Give the ground-state electron configuration predicred for each of the following ions: (a) \(\ln ^{+}\); (b) \(\mathrm{Cu}^{+} ;\)(c) \(\mathrm{Pb}^{2+} ;\) (d) \(\mathrm{Se}^{2-}\).

The first step is to identify the atomic number of each element, which represents the number of protons (which equals the number of electrons in a neutral atom). Indium (In) has an atomic number of 49, copper (Cu) - 29, lead (Pb) - 82, and selenium (Se) - 34.
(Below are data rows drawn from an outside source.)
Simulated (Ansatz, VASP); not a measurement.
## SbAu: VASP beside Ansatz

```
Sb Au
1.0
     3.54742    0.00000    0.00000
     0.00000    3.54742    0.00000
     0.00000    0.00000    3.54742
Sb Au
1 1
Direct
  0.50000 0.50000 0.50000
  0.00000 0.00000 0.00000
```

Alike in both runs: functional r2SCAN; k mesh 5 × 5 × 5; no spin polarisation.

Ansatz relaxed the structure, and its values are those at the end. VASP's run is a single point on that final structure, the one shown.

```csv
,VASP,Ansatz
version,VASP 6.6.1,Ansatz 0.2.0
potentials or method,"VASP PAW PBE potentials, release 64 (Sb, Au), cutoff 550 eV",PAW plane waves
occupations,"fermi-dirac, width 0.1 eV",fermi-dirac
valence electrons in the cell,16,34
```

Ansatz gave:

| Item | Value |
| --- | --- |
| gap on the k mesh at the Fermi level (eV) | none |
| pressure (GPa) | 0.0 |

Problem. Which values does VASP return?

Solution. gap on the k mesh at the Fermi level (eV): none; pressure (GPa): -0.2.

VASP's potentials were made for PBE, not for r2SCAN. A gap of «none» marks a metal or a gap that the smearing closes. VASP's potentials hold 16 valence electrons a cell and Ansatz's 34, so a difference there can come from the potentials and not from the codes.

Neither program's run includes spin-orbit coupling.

Since ions have charges, the number of electrons is different from the atomic number. For cations (positive charge), subtract the charge from the atomic number to get the number of electrons; for anions (negative charge), add the charge to the atomic number. (a) \(\mathrm{In}^{+}\): 49 - 1 = 48 electrons(b) \(\mathrm{Cu}^{+}\): 29 - 1 = 28 electrons(c) \(\mathrm{Pb}^{2+}\): 82 - 2 = 80 electrons(d) \(\mathrm{Se}^{2-}\): 34 + 2 = 36 electrons

Write the electron configuration for each element as if it were neutral, and then adjust for the ionic charge by adding or removing electrons according to the charge. Remember that the electron configuration must follow the order of sublevels by energy (Aufbau principle) and respect Hund's rule (maximize unpaired electrons before pairing) and the Pauli exclusion principle (no more than two electrons per orbital with opposite spins).(a) \(\mathrm{In}^{+}\): The neutral In would have \(\mathrm{Kr}\ 4d^{10}\ 5s^2\ 5p^1\); remove one electron to account for the +1 charge, starting from the highest energy level, giving \(\mathrm{Kr}\ 4d^{10}\ 5s^2\).(b) \(\mathrm{Cu}^{+}\): The neutral Cu would have \(\mathrm{Ar}\ 3d^{10}\ 4s^1\); remove one electron to account for the +1 charge, giving \(\mathrm{Ar}\ 3d^{10}\).(c) \(\mathrm{Pb}^{2+}\): The neutral Pb would have \(\mathrm{Xe}\ 4f^{14}\ 5d^{10}\ 6s^2\ 6p^2\); remove two electrons from the highest energy level (6p) to account for the +2 charge, giving \(\mathrm{Xe}\ 4f^{14}\ 5d^{10}\ 6s^2\).(d) \(\mathrm{Se}^{2-}\): The neutral Se would have \(\mathrm{Ar}\ 3d^{10}\ 4s^2\ 4p^4\); add two electrons to the highest energy level (4p) to account for the -2 charge, giving \(\mathrm{Ar}\ 3d^{10}\ 4s^2\ 4p^6\), which is the same as \(\mathrm{Kr}\).